Monkey Brains At Work
Now that Michele Bachmann has dropped out of the race for the GOP presidential nomination, we are left with an array of the usual suspects in American politics — namely a bunch of men who seem to spend much of their lives bragging about how tough they are.
We have Rick Perry waxing macho about the number of executions he's overseen in Texas and Rick Santorum threatening to bomb Iran. There's Newt Gingrich proclaiming that the race is going to boil down to being between "Newt and not-Newt." Even the septuagenarian Ron Paul starts his campaign appearances with Darth Vader's theme music, which he uses to emphasize how dangerous he is to Mitt Romney.
As any zoologist would instantly recognize, what we have here are a bunch of male primates vying for dominance. [Emphasis added]
Professor Sapolski zeroes in on one species in particular: the rhesus monkey. He then explains in easily understood terms what studies of those monkey brains show us about the role of the brain in that dominance. That part of the essay is especially engaging because it contains a few surprises. The part of the brain that gets the most workout is not the "beat 'em up" center but the one that understands social connections and interactions. And that is rich with significance.

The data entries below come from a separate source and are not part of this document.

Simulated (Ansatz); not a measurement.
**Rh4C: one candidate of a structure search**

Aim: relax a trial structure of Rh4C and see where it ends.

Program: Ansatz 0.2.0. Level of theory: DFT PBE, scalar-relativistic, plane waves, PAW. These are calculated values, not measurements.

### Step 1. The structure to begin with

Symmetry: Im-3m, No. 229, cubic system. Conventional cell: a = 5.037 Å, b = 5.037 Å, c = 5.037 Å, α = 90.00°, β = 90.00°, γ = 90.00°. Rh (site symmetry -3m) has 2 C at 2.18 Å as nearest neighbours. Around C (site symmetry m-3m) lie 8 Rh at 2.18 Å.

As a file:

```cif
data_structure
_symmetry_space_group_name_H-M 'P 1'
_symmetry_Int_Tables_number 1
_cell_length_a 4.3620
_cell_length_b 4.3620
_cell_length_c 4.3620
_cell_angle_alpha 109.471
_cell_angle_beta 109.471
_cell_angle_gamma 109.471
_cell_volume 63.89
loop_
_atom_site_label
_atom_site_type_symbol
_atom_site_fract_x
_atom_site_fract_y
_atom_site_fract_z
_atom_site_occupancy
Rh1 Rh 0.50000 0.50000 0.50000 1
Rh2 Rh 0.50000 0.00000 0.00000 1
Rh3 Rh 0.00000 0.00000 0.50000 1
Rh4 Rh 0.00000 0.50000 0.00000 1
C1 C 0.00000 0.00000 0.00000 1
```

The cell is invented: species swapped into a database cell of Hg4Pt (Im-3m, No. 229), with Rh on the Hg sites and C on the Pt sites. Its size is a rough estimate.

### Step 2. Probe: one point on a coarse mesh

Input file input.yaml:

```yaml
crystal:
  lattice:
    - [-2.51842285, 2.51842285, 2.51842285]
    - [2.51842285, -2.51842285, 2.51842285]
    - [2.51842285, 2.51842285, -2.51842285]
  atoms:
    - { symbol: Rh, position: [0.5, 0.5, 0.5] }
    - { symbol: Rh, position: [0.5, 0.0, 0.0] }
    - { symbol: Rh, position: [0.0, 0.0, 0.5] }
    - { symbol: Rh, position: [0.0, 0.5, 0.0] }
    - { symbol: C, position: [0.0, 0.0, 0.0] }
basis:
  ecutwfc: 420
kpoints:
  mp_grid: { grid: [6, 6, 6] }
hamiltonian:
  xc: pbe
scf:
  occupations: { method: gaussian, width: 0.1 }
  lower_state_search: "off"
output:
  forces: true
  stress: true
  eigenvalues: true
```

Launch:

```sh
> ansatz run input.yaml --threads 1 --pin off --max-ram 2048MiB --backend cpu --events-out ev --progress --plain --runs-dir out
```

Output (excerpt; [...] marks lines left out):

And there is an instructive lesson here for this presidential season. As the candidates vie to show how tough they are on Iran, the national debt and those suffering polar bears trying to foist the myth of global warming on us, we should think about those high-ranking, bully-boy rhesus monkeys and their large rostral prefrontal cortexes. It's likely that politicians too have developed parts of their brain that could be put to better use than feuding and posturing. Perhaps it's time for humans to demand that our leaders use their brains for more than coordinating the muscles responsible for chest thumping.
From your lips to the remaining candidates' ears, Professor.